Midway through the week, the leadership decided to see how far we could stretch the capacity of these young people for solitude and prayer. We loaded them into buses and drove them up the Northern California coast to the deserted expanse of the Bodega dunes. Gathered within the folds of the rolling sand, amid clusters of native grasses and twisting cypress trees, we talked to the students about the history of silence and solitude in the Christian tradition. We talked about the early desert Abbas and Ammas, the development of cloistered communities, and, in particular, the many times Jesus sought communion with God in lonely and deserted places. We asked the youth to see this time of silence and solitude not as a time of emptiness, but as a time of presence, a time to fully welcome God’s love and companionship. As patches of fog from the Pacific Ocean drifted over us, we handed out journals and blankets and sent the young people out to pray.
I remember walking through the dunes carefully observing the praying teenagers. Some students sat atop mounds of sand, looking off to the horizon; others preferred low places, clefts and crevices stacked with driftwood. Some students lay on their backs, heads resting on their journals, watching gray shrouds of mist creep over the blue sky. Other students seemed oblivious to their surroundings, their heads bowed as they scribbled intently in their journals. As the hours passed some young people rolled themselves up in their blankets and closed their eyes, while others stood and meandered slowly toward the sea.
When the prayer time came to a close, I gathered the students together in small groups. What was it like to pray?
I asked. What were you like? What was God like?
At the end of the week we asked the students to evaluate the retreat: What was the most enjoyable aspect of our time together?

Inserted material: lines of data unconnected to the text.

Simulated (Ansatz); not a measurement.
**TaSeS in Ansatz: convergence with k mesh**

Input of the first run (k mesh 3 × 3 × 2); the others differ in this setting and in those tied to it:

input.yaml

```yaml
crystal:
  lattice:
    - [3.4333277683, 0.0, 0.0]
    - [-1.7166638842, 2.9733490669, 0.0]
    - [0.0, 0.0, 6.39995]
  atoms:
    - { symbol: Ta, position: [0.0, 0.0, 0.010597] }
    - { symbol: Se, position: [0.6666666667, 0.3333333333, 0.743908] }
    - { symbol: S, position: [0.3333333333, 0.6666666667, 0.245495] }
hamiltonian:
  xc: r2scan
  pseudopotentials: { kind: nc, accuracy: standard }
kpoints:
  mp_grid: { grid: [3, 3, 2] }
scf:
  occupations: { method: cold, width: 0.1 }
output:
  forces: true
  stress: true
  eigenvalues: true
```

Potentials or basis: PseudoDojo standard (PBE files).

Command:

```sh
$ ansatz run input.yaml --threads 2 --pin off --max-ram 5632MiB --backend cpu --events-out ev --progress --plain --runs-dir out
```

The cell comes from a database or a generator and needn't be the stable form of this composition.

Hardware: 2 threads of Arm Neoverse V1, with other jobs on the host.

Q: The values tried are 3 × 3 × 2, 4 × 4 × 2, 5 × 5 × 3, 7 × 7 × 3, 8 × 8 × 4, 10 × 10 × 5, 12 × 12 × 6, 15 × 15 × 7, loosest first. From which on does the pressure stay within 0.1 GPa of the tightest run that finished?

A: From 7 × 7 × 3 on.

Despite volleyball, game nights, talent shows, karaoke, discussion groups, outings to San Francisco, and plenty of free time, the great majority responded, The afternoon praying in the dunes.
When I asked them why, they said things like, I’ve never had that much unscheduled time before.
Or It was so peaceful to be told that it’s okay to just rest with God.
Or My life is so stressful. I’ve never had time to just chill with God.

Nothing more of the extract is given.